Chan, who finished fifth in Vancouver in 2010, clinched silver behind Japan’s Yuzuru Hanyu in Sochi, where he had been favored to win.
The result made the now 27-year-old the latest in a long line of Canadian male skaters who just missed the top podium place at the Olympics, capping an experience he remembers overall as a painful “whirlwind”.
”I lived those Olympic two weeks both times and I don’t remember much,“ Chan told Reuters in an interview of his previous Games experiences. ”I don’t think I remember much because I was so living in fear every single moment.
”After the competition I had to live with the disappointment of not winning gold, but before I remember clearly over-analysing every situation.
”The minute you step into the (Olympic) village you start analysing and (your) brain is on overdrive.
“Is eating this or touching this going to affect my program? To that point, to the -Nth degree. That ruined, absolutely ruined, the experience for me.”
Despite taking an additional silver in Sochi for the team competition, Chan subsequently sat out the next season before a comeback in 2015-2016.
A three-time world champion, Chan is known for his artistry in an era of ever-increasing quad jumps, a trend he has regarded with caution amid concerns about skater safety. [nL8N1OF087]

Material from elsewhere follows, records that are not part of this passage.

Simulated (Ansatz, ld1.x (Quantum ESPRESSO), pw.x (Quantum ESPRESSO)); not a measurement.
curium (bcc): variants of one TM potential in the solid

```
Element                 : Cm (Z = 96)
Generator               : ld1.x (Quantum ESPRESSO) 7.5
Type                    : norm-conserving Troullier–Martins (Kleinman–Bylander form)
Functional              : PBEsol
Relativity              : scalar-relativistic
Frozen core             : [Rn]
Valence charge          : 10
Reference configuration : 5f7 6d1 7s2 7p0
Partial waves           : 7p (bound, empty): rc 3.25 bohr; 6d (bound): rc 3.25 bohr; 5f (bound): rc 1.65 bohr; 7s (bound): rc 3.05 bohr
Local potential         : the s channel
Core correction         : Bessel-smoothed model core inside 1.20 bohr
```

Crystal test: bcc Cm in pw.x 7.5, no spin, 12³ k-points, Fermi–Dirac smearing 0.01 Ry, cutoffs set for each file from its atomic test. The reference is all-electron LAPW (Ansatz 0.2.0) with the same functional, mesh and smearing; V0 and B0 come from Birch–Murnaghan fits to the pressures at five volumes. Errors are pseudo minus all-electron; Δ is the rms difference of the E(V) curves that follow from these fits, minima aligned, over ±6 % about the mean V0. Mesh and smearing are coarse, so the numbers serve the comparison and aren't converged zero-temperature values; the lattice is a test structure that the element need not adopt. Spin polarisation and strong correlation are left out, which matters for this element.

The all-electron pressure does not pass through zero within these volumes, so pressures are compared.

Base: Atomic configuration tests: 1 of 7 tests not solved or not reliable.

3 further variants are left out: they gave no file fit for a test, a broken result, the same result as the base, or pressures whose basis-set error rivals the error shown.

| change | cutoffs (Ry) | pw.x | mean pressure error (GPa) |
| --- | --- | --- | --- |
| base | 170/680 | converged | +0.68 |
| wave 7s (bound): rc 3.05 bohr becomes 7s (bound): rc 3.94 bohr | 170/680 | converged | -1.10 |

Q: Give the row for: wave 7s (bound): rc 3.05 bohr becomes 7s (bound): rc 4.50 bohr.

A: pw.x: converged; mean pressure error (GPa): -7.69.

In the 2017 world championships in Helsinki, Chan landed three quadruple jumps in his free program for the first time, but still only finished fourth, with each of the podium finishers, Japanese duo Yuzuru Hanyu and Shoma Uno, and China’s Jin Boyang, landing four.
“When you see them doing all these jumps, it is amazing. It’s motivating, you want to try it,” Chan said.
“But I have to constantly remind myself that my plan is completely different. I‘m at a different point, my approach to competition and my prep is completely different.”
Still, at October’s Skate Canada Chan finished a disappointing fourth after scaling back the difficulty of his routine and even then falling on his opening quadruple toeloop.
He then skipped the next Grand Prix event to focus on training.
“Clearly I‘m not going to do ... five quads in the amount of time I have left going into the Olympics, it is not possible,” said Chan, acknowledging that age is another factor making it hard to keep up.
Using his last two Olympics as a base, Chan is aiming for different goals this time.
“I don’t want to end my third Games being like, ‘why did I feel fear again?’ That is what I am working so hard on,” he said.
”My goal right now is not gold, it’s not a medal. It is after they announce my name, taking my position and before I hear my music to be like ‘Okay, I‘m ready. I want to be here.’
“Because I have never said that to myself when I start my program at a competition. I have never said ‘I want to be here.’ It’s always like ‘I can’t wait for this to be over’ or ‘Okay, here we go,'” he added.
”If I can master that on the biggest stage, take my position in front of thousands of people watching and have the confidence to say ‘right, let’s do this.’
“Imagine how I can take that into my life after skating.”